A workload is the central concept in Apache Solr Orbit. It defines:
Workloads are defined in a workload.json file. Pre-built workloads for Apache Solr are at https://github.com/apache/solr-orbit-workloads.
A test procedure is a named configuration within a workload that specifies a particular benchmark scenario. A workload can have multiple test procedures; you select one with --test-procedure when running the benchmark.
A pipeline is a sequence of high-level phases that a benchmark run executes:
| Pipeline | Description |
|---|---|
benchmark-only | Run against an existing Solr cluster; no provisioning |
docker | Start a Solr cluster via Docker, then benchmark, then tear down |
from-distribution | Download and install Solr, benchmark, tear down |
from-sources | Build Solr from source, install, benchmark, tear down |
A collection is a logical grouping of documents distributed across shards. Collections are defined in the workload's "collections" array and are created before benchmarking begins.
Each shard in a collection can have multiple replicas. Apache Solr supports three replica types:
Shard Leader — The primary replica of a shard, responsible for accepting writes and coordinating replication.

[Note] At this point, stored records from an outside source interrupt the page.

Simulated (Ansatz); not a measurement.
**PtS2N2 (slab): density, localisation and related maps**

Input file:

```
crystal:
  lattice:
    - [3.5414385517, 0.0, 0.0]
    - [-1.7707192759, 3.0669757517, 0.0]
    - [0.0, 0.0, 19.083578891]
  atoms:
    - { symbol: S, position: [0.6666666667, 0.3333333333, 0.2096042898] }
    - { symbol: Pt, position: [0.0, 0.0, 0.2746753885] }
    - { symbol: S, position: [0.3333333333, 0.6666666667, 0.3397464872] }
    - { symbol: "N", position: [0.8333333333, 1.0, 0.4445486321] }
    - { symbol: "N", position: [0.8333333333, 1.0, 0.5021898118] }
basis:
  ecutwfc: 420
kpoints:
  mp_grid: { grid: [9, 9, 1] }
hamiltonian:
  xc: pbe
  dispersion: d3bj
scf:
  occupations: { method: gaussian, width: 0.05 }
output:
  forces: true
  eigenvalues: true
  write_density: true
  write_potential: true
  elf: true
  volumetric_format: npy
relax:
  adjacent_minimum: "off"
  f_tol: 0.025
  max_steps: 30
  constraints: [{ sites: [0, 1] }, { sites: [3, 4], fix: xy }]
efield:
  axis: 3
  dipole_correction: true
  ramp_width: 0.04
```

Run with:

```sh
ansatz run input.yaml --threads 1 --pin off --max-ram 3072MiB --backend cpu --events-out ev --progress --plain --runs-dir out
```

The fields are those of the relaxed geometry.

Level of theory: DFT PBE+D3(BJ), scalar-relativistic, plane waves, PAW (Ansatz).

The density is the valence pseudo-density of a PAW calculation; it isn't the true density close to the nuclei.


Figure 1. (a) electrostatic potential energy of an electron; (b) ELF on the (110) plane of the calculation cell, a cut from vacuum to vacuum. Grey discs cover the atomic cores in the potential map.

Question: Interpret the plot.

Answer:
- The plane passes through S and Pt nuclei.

NRT Replica — A near-real-time replica that receives updates directly from the shard leader and participates in leader election.
TLOG Replica — A transaction-log replica that receives updates via replication from the shard leader and buffers changes in a transaction log.
Pull Replica — A read-only replica that only receives index segments from the shard leader, not transaction log entries.
A configset is a named set of Solr configuration files (primarily schema.xml and solrconfig.xml) stored in ZooKeeper. Every collection references a configset. Supply a custom configset in your workload's configset-path. See the Apache Solr Reference Guide for more information.
Operations are the individual benchmarking actions. Built-in operations include:
| Operation | Description |
|---|---|
bulk-index | Index a batch of documents from a corpus |
search | Execute a Solr query |
commit | Issue a hard (or soft) commit to Solr |
optimize | Issue an optimize (force-merge) command |
wait-for-merges | Wait until all background merge operations finish |
paginated-search | Cursor-paginated search using cursorMark |
create-collection | Create a Solr collection |
delete-collection | Delete a Solr collection |
raw-request | Execute an arbitrary Solr Admin API request |
A schedule controls how an operation executes: number of iterations, target throughput (ops/s), warmup iterations, and parallel client count.
Corpora are the datasets used by workloads. Each corpus references one or more data files (gzip-compressed NDJSON). Apache Solr Orbit downloads corpora from the workload repository or a configured data URL.
Facets are Solr's aggregation mechanism for computing counts, statistics, and groupings over search results.
At the end of each benchmark run, Apache Solr Orbit prints a summary table and saves it to disk. The table covers these metrics for every task in the challenge:
| Metric | Description |
|---|---|
| Throughput | Operations completed per second |
| Service time | Round-trip time from client request to client receipt of response |
| Latency | Service time plus any queue waiting time (differs from service time only when target-throughput is set) |
| Error rate | Fraction of operations that returned an error |
These terms are often used interchangeably in the industry but have distinct meanings in Apache Solr Orbit:
| Metric | Common definition | Apache Solr Orbit definition |
|---|---|---|
| Service time | Server processing time, excluding network | Time from when the HTTP client sends the request to when it receives the full response — including network latency, load balancer overhead, and serialization/deserialization |
| Latency | Service time plus network latency | Service time plus any time the request spent waiting in a local queue before being dispatched — only non-zero when target-throughput is configured |
Processing time measures the overhead that Apache Solr Orbit adds during a request — for example, setting up the request context or dispatching to the client library. It is distinct from and excluded from service time measurements. This value is useful for understanding the benchmarking tool's own footprint.
Service time is measured from the moment the HTTP client sends the request until the moment it receives the complete response. It includes:
Latency is service time plus any time the request spent waiting in a local queue before being sent. A queue only builds up when you set target-throughput on a task and the cluster cannot keep up with the requested rate. In that case, subsequent requests must wait for an earlier request to complete, adding queue time to the total latency.
When no target-throughput is set — or when the cluster can handle every request as fast as they arrive — latency equals service time.
Throughput is the rate at which Apache Solr Orbit issues requests, assuming that responses are returned instantaneously. It is not a measure of how many requests completed; it is a measure of how quickly requests were dispatched.
Pure throughput mode (target-throughput not set): Requests are issued as fast as possible — each client sends one request, waits for the response, then sends the next. Latency equals service time.
Throughput-throttled mode (target-throughput set): Requests are issued at a target rate (in ops/s). If you set a rate higher than the cluster can sustain, requests pile up in the local queue and latency grows. Set target-throughput to a value you know is achievable; see Target throughput for practical guidance.